Boycotts. Sit ins. Rallies. The ACLU is encouraging non-violent forms of protest to combat a new and controversial Mississippi law. Under the Religious Freedom Restoration Act, business owners do not have to take actions that go against their religious beliefs. However, many in the lesbian, gay, bisexual, and transgender community see the law as giving license to discriminate.

People gathered on the beach in Biloxi Tuesday night to show pride and to protest a law they said makes it legal for businesses to discriminate against the LGBT community.

Jena Pierce of the Mississippi Gulf Coast Lesbian and Gay Community Centers said, "We're going to fight. We're not going to stand down, because that's what they want. They want us to leave."
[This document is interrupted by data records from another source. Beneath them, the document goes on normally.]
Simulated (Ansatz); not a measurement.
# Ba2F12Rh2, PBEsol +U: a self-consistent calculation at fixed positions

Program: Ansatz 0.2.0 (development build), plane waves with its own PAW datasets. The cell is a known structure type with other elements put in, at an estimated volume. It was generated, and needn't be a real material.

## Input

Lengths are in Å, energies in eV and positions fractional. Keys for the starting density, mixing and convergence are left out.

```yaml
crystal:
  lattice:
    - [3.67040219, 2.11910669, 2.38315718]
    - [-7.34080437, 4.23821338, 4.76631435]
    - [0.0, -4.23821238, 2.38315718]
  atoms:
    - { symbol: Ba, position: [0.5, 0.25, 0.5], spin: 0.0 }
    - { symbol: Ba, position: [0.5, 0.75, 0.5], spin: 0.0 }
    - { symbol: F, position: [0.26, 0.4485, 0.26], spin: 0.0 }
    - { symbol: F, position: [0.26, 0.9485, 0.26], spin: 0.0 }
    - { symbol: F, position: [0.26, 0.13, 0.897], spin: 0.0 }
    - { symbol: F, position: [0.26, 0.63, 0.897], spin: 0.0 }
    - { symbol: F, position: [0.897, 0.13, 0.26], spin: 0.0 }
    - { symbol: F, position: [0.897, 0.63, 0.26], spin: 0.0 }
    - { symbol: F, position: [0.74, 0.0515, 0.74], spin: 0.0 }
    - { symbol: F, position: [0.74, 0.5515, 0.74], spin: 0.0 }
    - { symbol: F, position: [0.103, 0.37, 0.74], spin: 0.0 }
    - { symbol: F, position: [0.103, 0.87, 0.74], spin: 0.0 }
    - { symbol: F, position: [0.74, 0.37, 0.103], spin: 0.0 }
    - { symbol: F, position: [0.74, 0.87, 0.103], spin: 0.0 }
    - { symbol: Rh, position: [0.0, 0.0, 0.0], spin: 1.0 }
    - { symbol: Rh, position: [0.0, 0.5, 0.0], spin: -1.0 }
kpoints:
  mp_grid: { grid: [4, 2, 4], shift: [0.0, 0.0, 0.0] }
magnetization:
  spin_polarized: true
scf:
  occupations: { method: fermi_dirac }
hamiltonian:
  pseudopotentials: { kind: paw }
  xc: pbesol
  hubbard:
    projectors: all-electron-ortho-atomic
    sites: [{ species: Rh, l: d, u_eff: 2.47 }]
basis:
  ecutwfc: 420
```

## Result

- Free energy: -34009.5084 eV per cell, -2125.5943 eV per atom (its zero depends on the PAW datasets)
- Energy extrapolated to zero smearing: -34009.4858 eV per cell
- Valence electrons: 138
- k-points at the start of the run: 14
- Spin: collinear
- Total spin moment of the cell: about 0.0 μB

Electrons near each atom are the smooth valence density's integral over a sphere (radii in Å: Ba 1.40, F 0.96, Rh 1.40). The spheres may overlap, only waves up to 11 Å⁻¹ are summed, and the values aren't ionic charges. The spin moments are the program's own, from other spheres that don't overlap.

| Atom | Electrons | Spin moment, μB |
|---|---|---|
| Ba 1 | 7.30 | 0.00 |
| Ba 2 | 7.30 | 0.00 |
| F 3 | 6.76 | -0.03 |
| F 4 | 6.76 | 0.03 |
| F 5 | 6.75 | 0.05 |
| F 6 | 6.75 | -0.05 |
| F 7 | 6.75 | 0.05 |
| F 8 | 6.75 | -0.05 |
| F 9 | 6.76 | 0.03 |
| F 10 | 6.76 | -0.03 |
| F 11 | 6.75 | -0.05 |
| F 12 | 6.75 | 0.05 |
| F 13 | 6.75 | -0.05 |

"If you don't want to be gay that's fine with us," said Jeff Perkins-White. "To tell me that my life has to be governed by your beliefs, I don't care who you are. I don't know you. And if I do know you, unless you pay my bills like he [husband] does, you really don't get to say anything."

Constance Gordon of the ACLU said the best weapon against the law is economic pressure.

"Our problem is tolerance. Our problem is tolerance for intolerance. How many times have you heard a person say something you didn't believe in and went right back and spent your money," said Gordon. "Patronize those who patronize us. Don't get mad. Don't get upset. Don't feel bad. Just know that your money can be better spent somewhere else."

Gordon told the crowd to look for stores that display a sticker with a logo that says, "We don't discriminate. If you're buying, we're selling."

The LGBT community said this fight is not one they can win alone.

"A huge thank you to all our straight allies," protestor Kenny Givens said. "Because slaves were not freed by themselves. Women didn't get their rights without men, and the Civil Rights Movement didn't happen with just blacks alone. "

The protestors said the change they want won't happen overnight, but they are hopeful it will in time.

"This new generation, as they grow older, I think they won't tolerate a lot of the things," said Gordon. "They turn 18 and start being more politically savvy, they are going to definitely make some changes, because Mississippi is way more progressive than a lot of people think. A lot of our lawmakers are of an older generation, but as time goes on things are going to change."

In a statement after Monday's Supreme Court decision on a case regarding religious freedoms, Governor Phil Bryant said that Mississippi did the right thing by enacting the Religious Freedom Restoration Act at the state level and protecting the religious liberty of Mississippians.